First-term mayor and trustee turned out
By Liz Schevtchuk Armstrong
Challengers swept the elections on Tuesday (March 19) in Nelsonville, winning the mayor’s seat and two trustee positions.
Trustee Chris Caccamise, who opposed Mayor Bill O’Neill, the first-term incumbent, won by 15 votes, 110-95, or 54 percent to 46 percent. Caccamise was appointed in August to the Village Board to fill a vacancy. He noted to The Current that he believes he is the first Mexican-American mayor of the village.
Newcomers Dove Pedlosky and Lisa Mechaley defeated first-term incumbent Alan Potts to fill the two open trustee seats. (Nelsonville voters in 2017 approved an expansion of the Village Board from three to five members.) Pedlosky received 117 votes, Mechaley won 116 and Potts had 103. Pedlosky and Mechaley will join Trustees Michael Bowman and David Moroney.
Nelsonville has 413 registered voters. In 2017, O’Neill, running unopposed, received 86 votes, and Potts, also running unopposed, received 81. In the Tuesday election, 203 voters participated, for a turnout of just under 50 percent.
The new mayor and trustees will be sworn in at 7:30 p.m. on Tuesday, April 2, at Village Hall. The term for each position is two years.
At a meeting of the Nelsonville Village Board the day after the election, Caccamise said: “I’d like to compliment Alan and the mayor. They’ve done a wonderful job. The mayor has amazing ideas. I would just simply approach them from a slightly different way.”
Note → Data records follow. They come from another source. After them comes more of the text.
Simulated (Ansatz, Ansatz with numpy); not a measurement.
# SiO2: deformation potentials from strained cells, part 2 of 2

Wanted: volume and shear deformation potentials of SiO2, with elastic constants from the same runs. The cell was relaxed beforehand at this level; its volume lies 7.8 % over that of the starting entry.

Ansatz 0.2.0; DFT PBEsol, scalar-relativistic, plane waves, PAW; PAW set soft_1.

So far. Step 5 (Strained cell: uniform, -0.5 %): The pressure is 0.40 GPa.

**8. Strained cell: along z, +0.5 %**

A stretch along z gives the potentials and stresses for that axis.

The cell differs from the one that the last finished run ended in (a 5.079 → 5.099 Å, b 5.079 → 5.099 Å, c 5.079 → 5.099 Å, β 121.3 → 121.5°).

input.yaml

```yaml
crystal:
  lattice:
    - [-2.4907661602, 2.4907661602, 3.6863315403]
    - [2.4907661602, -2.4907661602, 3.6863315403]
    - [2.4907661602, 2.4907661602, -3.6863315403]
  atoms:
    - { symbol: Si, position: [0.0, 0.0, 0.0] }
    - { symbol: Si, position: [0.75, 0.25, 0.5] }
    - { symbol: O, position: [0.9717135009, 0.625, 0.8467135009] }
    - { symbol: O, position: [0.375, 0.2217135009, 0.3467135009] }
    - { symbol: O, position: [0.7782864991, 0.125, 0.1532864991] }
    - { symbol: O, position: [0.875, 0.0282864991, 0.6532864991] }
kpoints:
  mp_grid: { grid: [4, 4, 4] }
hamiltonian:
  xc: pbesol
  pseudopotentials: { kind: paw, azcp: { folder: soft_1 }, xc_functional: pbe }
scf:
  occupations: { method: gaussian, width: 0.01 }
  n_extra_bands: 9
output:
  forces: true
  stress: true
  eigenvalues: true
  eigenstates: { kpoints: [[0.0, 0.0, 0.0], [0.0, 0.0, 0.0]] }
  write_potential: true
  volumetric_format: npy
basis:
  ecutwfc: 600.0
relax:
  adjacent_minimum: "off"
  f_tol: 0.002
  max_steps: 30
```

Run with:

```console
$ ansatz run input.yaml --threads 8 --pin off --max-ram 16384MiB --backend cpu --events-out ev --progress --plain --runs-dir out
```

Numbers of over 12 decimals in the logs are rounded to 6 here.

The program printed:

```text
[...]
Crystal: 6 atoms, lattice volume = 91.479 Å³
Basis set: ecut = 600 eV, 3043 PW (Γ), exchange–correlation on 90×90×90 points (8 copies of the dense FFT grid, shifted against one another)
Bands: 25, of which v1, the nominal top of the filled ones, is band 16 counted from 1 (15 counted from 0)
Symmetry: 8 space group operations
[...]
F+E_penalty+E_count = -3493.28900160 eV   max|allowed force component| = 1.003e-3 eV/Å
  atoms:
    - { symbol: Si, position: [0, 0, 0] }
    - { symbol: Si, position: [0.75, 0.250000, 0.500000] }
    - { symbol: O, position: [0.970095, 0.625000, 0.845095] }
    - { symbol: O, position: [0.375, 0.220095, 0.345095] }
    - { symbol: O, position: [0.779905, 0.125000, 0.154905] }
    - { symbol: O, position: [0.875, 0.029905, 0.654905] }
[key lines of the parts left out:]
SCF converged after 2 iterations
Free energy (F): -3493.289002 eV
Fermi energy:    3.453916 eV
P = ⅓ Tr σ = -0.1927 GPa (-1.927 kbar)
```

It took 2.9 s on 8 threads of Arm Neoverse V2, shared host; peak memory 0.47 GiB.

During board member remarks, O’Neill said, “Thanks to everybody. It’s been a privilege. I’d like to think the Village for offering me the privilege of serving over the last two years. I hope I can walk away with some sense of achievement.”
Potts said: “It was a privilege to serve this village for the past two years. It takes a special kind of person to devote their time and energy to the governing of our village. It’s not a glamorous position, but it is worthwhile and important. Thank you for the opportunity, and I wish the incoming board members much success.”
The rhetoric before the vote was less reserved, much of it centered on how the Village Board has handled an application to build a cell tower overlooking the Cold Spring Cemetery. After the application was denied, Homeland Towers, Verizon and AT&T sued the village in federal court. (O’Neill said Wednesday that negotiations had broken down and he expected the cases to go to trial.)
Also at issue was whether a conservation easement should be applied to a 4-acre, village-owned plot in the Nelsonville Woods that would limit what the municipality could do with the land.
The campaign involved a clash of personalities. In a post at highlandscurrent.org during the week before the vote, Caccamise accused O’Neill of conducting himself “in a dictatorial fashion, not as a first among equals. He has concentrated power, making unilateral decisions, limiting the flow of information among the trustees and restricting our access to the village attorney, on whose counsel the entire board relies. He has treated his colleagues and the public with disdain and disrespect.”
O’Neill responded that Caccamise had been “a disappointment” as a trustee. “Meeting after meeting he sat quietly, never offering any perspectives whatsoever. Perhaps my supposed dictatorial style intimidated him.” He described Caccamise and the two challengers for trustee positions as a “nasty insurgency coalition.”
“There is more to running a village than cell towers,” wrote Potts in one post, charging that the challengers were part a group of residents called the Philipstown Cell Solutions Group had “morphed into a political action group with the goal of gaining control of the Nelsonville board.” The three challengers insisted they were not running exclusively on that issue, or the proposed easement.
Statements from New Board Members
“I am deeply honored and humbled to have been elected mayor of Nelsonville. We face a number of challenges as well as fantastic opportunities to improve our village in the immediate future. I am looking forward to facing these issues with the enthusiastic participation of the very capable and knowledgeable members of the Village Board of Trustees. I also wish to encourage participation in local government by as many of our citizens as possible. We need active participation by our constituents so that we can accurately and best represent them.”
“I want to thank everyone for choosing me to represent Nelsonville as a village trustee. I want to thank everyone who participated in this election, and I look forward to working with our mayor-elect and the other trustees to tackle issues like sewers, land preservation and parking.”
“It is an honor to receive the support of residents, my friends and neighbors. This village inspires me every day. My intention is to work hard for this community we all love. I encourage everyone in Nelsonville to voice their hopes and ideas as we work together in the months ahead.”